Reader challenge 1: Use ‘giddy’ more often. Giddy is a nice word.
The thing that makes us less tired, and more alert for that maths lesson tomorrow, is the number of sleep cycles we go through. One cycle lasts for, on average, 30 minutes, and so you (yes, you, stop leaning on the desk. Sit up straight.) can adjust your sleeping pattern so you wake up at the end of a cycle (for example 7.5 hours or even 9 hours if you have nothing better to do with yourself.) If you wake up frequently during the night (probably due to your cat scratching on the door like a maniac) then you won’t be completing sleep cycles and will not only forget your homework for Mrs Brown, but fall asleep in her class. Good job.

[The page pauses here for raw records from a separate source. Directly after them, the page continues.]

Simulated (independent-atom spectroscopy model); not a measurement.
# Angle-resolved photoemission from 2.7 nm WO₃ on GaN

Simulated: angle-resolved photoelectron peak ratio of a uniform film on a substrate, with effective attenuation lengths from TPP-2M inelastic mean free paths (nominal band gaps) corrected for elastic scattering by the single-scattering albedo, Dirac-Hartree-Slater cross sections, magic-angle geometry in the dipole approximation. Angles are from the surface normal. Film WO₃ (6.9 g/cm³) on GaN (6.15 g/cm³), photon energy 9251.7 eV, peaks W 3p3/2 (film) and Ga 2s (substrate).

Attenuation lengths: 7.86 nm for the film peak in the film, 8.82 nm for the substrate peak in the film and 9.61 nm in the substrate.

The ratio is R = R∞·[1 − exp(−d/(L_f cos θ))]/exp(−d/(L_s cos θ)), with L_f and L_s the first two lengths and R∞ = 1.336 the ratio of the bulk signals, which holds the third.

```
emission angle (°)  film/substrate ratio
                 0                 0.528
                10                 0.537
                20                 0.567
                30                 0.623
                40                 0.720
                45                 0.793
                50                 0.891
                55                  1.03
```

2. Never lend out pens, pencils or erasers without first referring to the “Rule of Stationary Lend-outs.” (RSL)
You know that one guy (we all have that guy) who seems to rely on others to give them equipment every day? I have had instances where my pen has stopped working and I can’t use my spare because of THIS GUY. It’s a tough life.
Before you ever waste your precious ink on that guy again, consider the Rule of Stationary Lend-outs.
(A) Your relationship with the guy (let’s call him Bob from now on) should extend to, at a bare minimum, the occasional chat; with smiling from both sides, eye contact and *gasp* maybe even a joke or two. (Your mother jokes prohibited) DO NOT give a pen to someone if you do not know their name. You will regret it later when you sweet, sweet ink is depleted onto Bob’s page. Probably just doodling anyway, you know what Bob’s like.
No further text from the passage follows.